I could go on and on, but there exists a simpler solution. This is the same solution I wrote about in 2012, and I will reiterate here.
Self-Flying Cars are a simpler and superior solution that can quickly become a reality since there already exist analogous infrastructure and technology that can be repurposed. Here is the modus operandi:
1. Take a drone type vehicle (think simple quad-copter drone), and equip it with autopilot control and guidance systems that every airplane already has installed. Then use a waze type navigation software, except this would route the drones to “lanes” created in the sky. The software would show where the other drones are and be able to navigate more easily. The routes would most likely be over existing major highways so you would easily have air rights to different locations.
2. Order a drone taxi, the same way one orders an Uber or Lyft today.
3. Type in the destination, sit back and let the self-flying car take off into the sky.
4. Think of it more like Bus Routes, than actual point to point. In LA for instance, you might catch a drone in Santa Monica, it would loop out over the 10 Freeway, zoom downtown to land in a designated area. From there, you would do local transportation (walk, bike, scooter, ride share, bus, etc.).
This does not mean that you would be driving haphazardly, but rather in a seamless line of drones lined up in an orderly fashion in an invisible lane in the sky. If you needed to increase capacity, another lane could be added at will at another altitude in the sky with no additional cost. A fleet of drones could go into almost any geographic area (there will, of course, be governmental interference on landing zones, etc.) and the simplicity of creating a landing space anywhere would make this mode of transportation flexible, easily accessible for everyone.
By comparison, adding another lane to a tunnel or fixing a mistake would require another costly earth boring operation and determining where to build stations for a tunnel system would require traffic studies, urban planning, and approvals. I hope you can see the potential error in calculations. Mistakes are set in stone.
I have similar reservations and criticisms with self-driving cars. I am doubtful that a fleet of self-driving cars will be the solution for congested traffic.
Theoretically, self-driving cars will be safer and more regulated at high speeds. So, if all the cars in the HOV or Fast Lanes were self-driving, you could safely drive at speeds of say 90mph. But, how would fast moving self-driving cars exit from the fast lane, if all the traffic on the 405 is at a stop, and there is no way to get in and out of the lanes? It is unlikely that every car on the highway is self-driving and thus easily routed during our lifetime. Besides, in what would you choose to travel, a car going 90mph or a flying taxi going 180mph? My guess, the self-flying taxi. They are coming faster than you might think. Check out this article about Uber and flying taxis.

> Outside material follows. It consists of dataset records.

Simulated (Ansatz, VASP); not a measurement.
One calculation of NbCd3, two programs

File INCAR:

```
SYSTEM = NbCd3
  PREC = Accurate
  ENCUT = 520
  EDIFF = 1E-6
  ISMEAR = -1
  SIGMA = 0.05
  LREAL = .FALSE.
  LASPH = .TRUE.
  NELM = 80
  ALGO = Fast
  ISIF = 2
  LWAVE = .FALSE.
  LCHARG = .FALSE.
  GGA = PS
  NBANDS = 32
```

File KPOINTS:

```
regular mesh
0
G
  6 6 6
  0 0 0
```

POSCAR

Speaking of speed, at the beginning of the article, I talked about the public reasons for the boring project. What is the non-public reason? My guess for Elon, it has more to do with Hyperloop and Hyper Speed.
While I believe the self-flying cars will be a great option, if Hyperloop technology can operate at speeds approaching 700 miles an hour, well, that just might be a game changer.
At the end of the day, it still won’t solve some of the problems on cost, capacity, and prolonged public planning, but, this is Elon Musk, so I would not bet against him.
However, when it comes to the boring project, I’d say he’s pretty boring and he just might have it wrong.
PS- in closing, I don’t think Elon is really “trying” to build tunnels for transportation. The current cost per mile for digging a tunnel is, I believe, around $1 Billion. Again, that is One Billion per MILE!
With the Boring project, you could “LEARN” how to drive down the cost per mile and perfect the underground drilling.
But, what is the REAL purpose of the Boring project? For Mars of course!!! I think if Elon and Boring Co. can perfect underground boring, then the colonization of Mars becomes that much more feasible.
Am I right? Who knows. But again, I would never bet against Elon.